Data Massaging

Sarita Upadhya
Jul 24
5 min read

For any machine learning task, the first step is to ensure that the data being considered is clean, reliable, aligned with the business objective to be achieved, taken from the recent past reflecting the current business scenario thus validating that it is fit for the purpose it is being used for. However, in real life situations data quality is usually a challenge, may be because it is collected manually, not standardized as per compliance or underlying rules, corrupted during data migration or many other reasons. Hence, checking the data and massaging it before proceeding with further analysis or implementation becomes crucial.
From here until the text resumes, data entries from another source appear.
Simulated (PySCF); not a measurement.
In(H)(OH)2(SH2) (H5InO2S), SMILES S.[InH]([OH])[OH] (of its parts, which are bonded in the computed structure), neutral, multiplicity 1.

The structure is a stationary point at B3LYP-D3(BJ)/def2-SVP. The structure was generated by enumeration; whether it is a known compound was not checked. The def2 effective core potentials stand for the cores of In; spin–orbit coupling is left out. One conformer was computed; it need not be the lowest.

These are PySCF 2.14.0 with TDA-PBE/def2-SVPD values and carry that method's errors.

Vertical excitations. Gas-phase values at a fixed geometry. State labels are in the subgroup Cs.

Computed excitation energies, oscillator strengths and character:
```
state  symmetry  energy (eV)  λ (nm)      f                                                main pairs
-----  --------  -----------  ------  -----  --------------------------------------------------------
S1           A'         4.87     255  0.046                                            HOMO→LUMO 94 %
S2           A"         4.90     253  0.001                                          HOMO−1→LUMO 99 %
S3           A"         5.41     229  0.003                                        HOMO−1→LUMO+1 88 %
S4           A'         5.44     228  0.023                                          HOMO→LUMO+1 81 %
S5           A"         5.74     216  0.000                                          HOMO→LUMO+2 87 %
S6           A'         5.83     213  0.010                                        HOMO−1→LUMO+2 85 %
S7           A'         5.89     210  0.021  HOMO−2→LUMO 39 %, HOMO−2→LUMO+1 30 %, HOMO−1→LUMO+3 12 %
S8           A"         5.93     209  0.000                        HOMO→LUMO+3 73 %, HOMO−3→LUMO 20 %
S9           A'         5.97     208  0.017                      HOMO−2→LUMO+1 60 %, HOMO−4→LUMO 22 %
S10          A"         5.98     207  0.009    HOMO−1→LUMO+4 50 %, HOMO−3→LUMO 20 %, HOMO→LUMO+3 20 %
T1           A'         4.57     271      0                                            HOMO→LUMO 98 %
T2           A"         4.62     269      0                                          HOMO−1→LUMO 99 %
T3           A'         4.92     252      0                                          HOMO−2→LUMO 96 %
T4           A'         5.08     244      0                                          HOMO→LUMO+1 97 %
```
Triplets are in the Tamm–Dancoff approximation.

In this article we will pick up data from the finance domain which is available here. Further we will identify data quality issues and try and fix them using different possible techniques.

About Data:

Data is published by MIT on Kaggle and the objective is to build a classification model to predict credit defaulters. There are 12 columns or features in the dataset and all are numeric data types. Let us massage this data, identify all possible challenges, and arrive at appropriate cleanup solutions. Data has 150000 observations and each observation corresponds to a customer who has either defaulted or not defaulted.

Field Name	Description
ID	Unique Identifier
Default	Binary variable to indicate if a customer has defaulted (1 indicates default and 0 indicates no default). Target variable to be predicted.
CC_Usage_last_month	Percentage of credit card usage in the last month
Age	Age of the customer
Num_loans_payment_delays_3_months	Number of loans with payment delays of more than 3 months in the last 3 years
Debt-to-income_ratio	Financial debt-to-income ratio
Monthly income amount	Monthly income amount
Num_loans_and_Num_cc_last_year	Number of loans (including vehicle or mortgage loans) and number of credit cards last year
Num_loans_payment_delays_60_days	Number of times the client has been over 60 days late in the last 3 years
Num_mortgage_loans	Number of mortgage loans
Num_loans_payment_delays_30_days	Number of payment delays over 30 days in the last 3 years
Num_dependents	Number of dependents

Data Quality Issues:

Observations from Statistical Summary:

	Mean	std	min	25%	50%	75%	max
CC_Usage_last_month	6.05	249.75	0.0	0.03	0.15	0.56	50708
Age	52.3	14.77	0.0	41	52	63	109
Num_loans_payment_delays_3_months	0.42	4.19	0.0	0	0	0	98
Debt-to-income_ratio	353.00	2037.81	0.0	0.18	0.37	0.87	329664
Monthly income amount	6670.22	14384.67	0.0	3400	5400	8249	3008750
Num_loans_and_Num_cc_last_year	8.45	5.15	0.0	5	8	11	58
Num_loans_payment_delays_60_days	0.27	4.17	0.0	0	0	0	98
Num_mortgage_loans	1.02	1.13	0.0	0	1	2	54
Num_loans_payment_delays_30_days	0.24	4.16	0.0	0	0	0	98
Num_dependents	0.76	1.12	0	0	0	1	20

Below is the list of observations for every field:

Field Name	Observation
CC_Usage_last_month	The maximum value of “CC_Usage_last_month” seems to be very high. As it is a percentage field, anything beyond a value of 100 seems to be incorrect.
Age	The minimum value in “Age” field is 0 which is incorrect or bad data.
Debt-to-income_ratio	The maximum value of “Debt-to-income_ratio” is too high. 75% of the records lie in the range of 0 through 0.87. Valid values should be between 0 through 1
Monthly income amount	· Minimum value of “Monthly income amount” is 0 which seems incorrect. · Maximum value of “Monthly income amount” is too high.

Missing Values:

Field Name	Count of Null values
Monthly income amount	29731 null values out of 150000 records
Num_dependents	3924 null values out of 150000 records

Imbalance in Data (Classification Problem):

A classification model can be trained well, if the data is balanced. That is, there should be near to equal number of records in each class. If the data is balanced, the model being trained will have a good representation of data belonging to each class and will be able to learn the difference between the them effectively.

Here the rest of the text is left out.